Thesis title: heteronationalism in unsocialist times: shifting norms of gender-sexuality-race on the russian screen during ‘transition’ (1986-2008)
As you can tell from the word “screen” in this blog’s title, TV histories are only one part of my research. Nevertheless, I hope this blog can offer you something useful whether in terms of theoretical thinking, methodologies or as an introduction to the incredibly niche[ that is, “incredibly niche” in Anglo-American context] topic of russian screen culture from the late twentieth century and early noughties.

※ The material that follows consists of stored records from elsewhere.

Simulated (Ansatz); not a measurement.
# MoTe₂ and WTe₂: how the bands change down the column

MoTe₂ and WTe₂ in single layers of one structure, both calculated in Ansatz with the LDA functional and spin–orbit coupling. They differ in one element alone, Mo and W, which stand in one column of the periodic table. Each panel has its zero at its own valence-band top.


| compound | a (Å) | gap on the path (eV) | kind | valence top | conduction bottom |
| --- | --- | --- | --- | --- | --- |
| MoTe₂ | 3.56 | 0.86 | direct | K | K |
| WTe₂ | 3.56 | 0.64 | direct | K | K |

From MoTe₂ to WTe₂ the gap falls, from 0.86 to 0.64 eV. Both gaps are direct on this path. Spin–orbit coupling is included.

My research seeks to explores the shifts in norms of gender and sexuality on the russian screen during the period often imagined in terms of “transition to democracy” – Mikhail Gorbachev’s ‘glasnost’ and ‘perestroika’ on one side and vladimir putin’s first expansionary war (2008 Invasion of Georgia) on the other. I pose three major questions. Did gender-sexual normativities on the russian screen change during this period and how? What were the ideological effects of these changes – which
subjects bodies get excluded on and erased from screen? [How] does queer [and] decolonial thinking help us answer the first two questions? To some extent, these questions are tautological because I do not pretend ‘scientific impartiality’ – my own personal encounters (interpellations by, rejections of, etc.) with the russian screen inform these questions themselves, foreshadow my answers and sculpt the overall cartography of my research. Speaking of the latter, a number of academic volumes on the role of women on the [pre-]soviet russian screen have appeared in the west since 1991. On the whole, these leave unaddressed issues of ‘transition’. So far, no substantial work of film scholarship on gender (or, indeed, women) and ‘transition’ exists. However, Emily Schukman Matthews’s Chapter in Ruptures and Continuities in Soviet/Russian Cinema (2018) explores the dominant construction of Woman in late-glasnost cinema – the glamorous prostitute. Significantly, this and other existing scholarship treats the category ‘Woman’ itself as stable, unitary and essential. Two related issues with existing scholarship are: the slippage between ‘wome/an’ and ‘gender’; and, a persistent blindness to intersectionality.
This year, I have started work on Chapter I of my thesis. This Chapter aims to reframe the debate by asking how dominant on-screen constructions (as opposed to representations) of Woman changed in relation to the broader socio-political context of transition – the emergence of an unsocialist russian heteronationalism. I start by arguing that popular films from the soviet twilight replaced the ‘working mother’ as the dominant Woman on-screen with a ‘sexually-emancipated’ (read, heteroticised) subject who rejects the factory-kitchen domesticity of her soviet predecessor. Two films are key in this regard: Vasily Pichul’s 1988 Little Vera was the first film to screen sexual intercourse outside of marriage and without feelings in soviet film history; one year later, the last soviet blockbuster, Petr Todorovsky’s Swedish co-production Intergirl (1989) became the first film to screen russian sex workers since the suppression of the twenties avante-garde. The still above is from Intergirl. In my opinion, this still both highlights the constructed looked-atness of the prostitute body on the late soviet screen and emphasises the glamour and desirability of her subject position through Western clothing, unattainable to most soviet citizens. Both films use the figure of Woman to explore the economic and, in Little Vera’s case, ideological bankruptcy of the soviet system. I argue that a number of nineties productions follow in the footsteps of these films to entrench the schizophrenic duality of Woman as Mary (suffering pure and resigned) and Magdalen (promiscuous and ‘fatal’) in a conservative effort to ‘re-masculinise’ the russian nation. In the process, these films reject the entirety of soviet culture as a corruption of natural Christian-Orthodox russian values. Finally, the emergence of domestically-produced sitcoms in the early noughties introduced a competing construction of ‘respectable’ or heteronormative Woman, defined through capitalist consumption and forward-looking reproduction of the affluent heterosexual family – possibly, signifying a shift away from ‘transition culture’. Despite these changes, this Chapter is haunted by two continuities in constructions of Woman on the russian screen: her compulsory heterosexuality; and, whiteness. [The latter is hardly surprising given that soviet Woman was always a white russian Woman under her red clothes.]